10 Excuses All Micro-Cheaters Make

From Cosmopolitan

Because if you’ve ever dated this type of subtle, sneaky, low-key asshole cheater who might never actually sleep with other people but he’s definitely not being what most dictionaries would identify as “faithful,” you’ve heard all of these at least once.

1. “Am I not allowed to have female friends now?” Of course you are, but ideally they’re not “friends” like Shannon who is single and constantly texting you like a teen between classes, and you’re constantly sending her GIFs while pretending to listen to how my day was.

2. “I can’t help it if other girls flirt with me.” Fair, but you can help how much you bask in the glow of their flirtation and never mention you have a girlfriend, and you can shut that shit down so they don’t get their hopes up, and you can act like a decent human being.

3. “I’m just being nice to your friends like you asked me to!” If I was that “nice” to your friends, they’d ask me if I had a condom. Don’t kid yourself.

4. “I didn’t know we were labeling things yet, so I didn’t tell my friends we were serious.” You also didn’t tell them we’d gone on dates, that I had a name, or that we’d slept at each other’s houses four out of seven nights last week? Yeah, that makes sense.

5. “Oh, so I guess you’re the only woman in the world who I’m allowed to get excited to talk to.” Yes. Of course I think that and am not at all simply calling you out for being seemingly equally excited to share your intimacy with me and with Beth. Bravo.

6. “You wouldn’t be flipping out like this if I was meeting a bunch of hot guys I really liked.” I don’t know your true sexuality, Ben, so maybe I would!
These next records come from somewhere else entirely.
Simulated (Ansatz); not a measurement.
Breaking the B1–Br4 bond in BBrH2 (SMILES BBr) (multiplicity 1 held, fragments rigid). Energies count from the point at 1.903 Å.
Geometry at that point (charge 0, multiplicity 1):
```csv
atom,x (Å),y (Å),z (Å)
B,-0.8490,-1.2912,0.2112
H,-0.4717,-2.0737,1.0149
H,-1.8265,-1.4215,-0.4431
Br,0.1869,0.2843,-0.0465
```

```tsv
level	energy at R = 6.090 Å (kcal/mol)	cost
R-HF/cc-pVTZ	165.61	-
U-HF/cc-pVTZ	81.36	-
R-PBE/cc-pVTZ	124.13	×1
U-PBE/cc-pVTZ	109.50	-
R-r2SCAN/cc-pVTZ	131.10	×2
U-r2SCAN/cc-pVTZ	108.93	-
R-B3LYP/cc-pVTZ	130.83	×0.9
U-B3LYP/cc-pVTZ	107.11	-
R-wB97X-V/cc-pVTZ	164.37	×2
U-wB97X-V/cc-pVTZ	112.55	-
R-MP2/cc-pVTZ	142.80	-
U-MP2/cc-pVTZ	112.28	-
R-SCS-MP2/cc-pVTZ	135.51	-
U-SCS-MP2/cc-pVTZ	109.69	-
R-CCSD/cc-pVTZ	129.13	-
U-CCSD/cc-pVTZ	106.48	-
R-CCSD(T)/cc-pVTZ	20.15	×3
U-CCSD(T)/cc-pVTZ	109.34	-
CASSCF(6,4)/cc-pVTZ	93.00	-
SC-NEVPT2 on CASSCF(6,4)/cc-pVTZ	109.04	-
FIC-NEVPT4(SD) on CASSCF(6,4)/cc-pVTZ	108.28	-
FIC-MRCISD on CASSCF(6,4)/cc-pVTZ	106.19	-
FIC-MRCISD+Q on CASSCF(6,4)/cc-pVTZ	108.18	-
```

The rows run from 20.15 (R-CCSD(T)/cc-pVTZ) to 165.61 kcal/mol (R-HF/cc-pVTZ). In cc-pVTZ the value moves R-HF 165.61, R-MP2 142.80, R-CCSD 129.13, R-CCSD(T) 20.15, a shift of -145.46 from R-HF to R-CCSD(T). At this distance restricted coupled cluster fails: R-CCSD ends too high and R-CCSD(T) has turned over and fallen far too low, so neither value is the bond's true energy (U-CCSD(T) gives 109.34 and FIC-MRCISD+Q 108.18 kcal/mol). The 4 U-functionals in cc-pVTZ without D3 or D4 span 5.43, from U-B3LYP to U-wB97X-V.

7. “I don’t always text you back because I know we’ll talk later, but I don’t see my other friends that often so I just text them more.” This is a sneaky way of saying, “I don’t really prioritize you as much because I know you’ll sleep with me, but this Instagram girl I’ve been texting is a fun, new challenge for me.”

8. “I’m just trying to be polite and anyway it’s just Facebook.” Do you know how many random dudes hit on me and my friends on Facebook? I don’t write them all back with “blushing” faces or else I’d have a phone full of dick pics I did not ask for. There’s a way to deal with it and still be polite, bro.

9. “If our relationship is strong, I should be able to sit next to other girls at parties and it shouldn’t matter to you.” OK, but the point is our relationship isn’t strong because you sit next to other people all the time and I hate it.

10. “If you’re a feminist then you should have no problem with me talking about how hot and cool and talented these girls are.” Damn, Daniel. Back at again with the good point that temporarily makes me put aside my suspicions and focus on my jealousy issues. See you tomorrow when I realize this is a crock of shit because you can want equal rights and also want your boyfriend to not be a turd.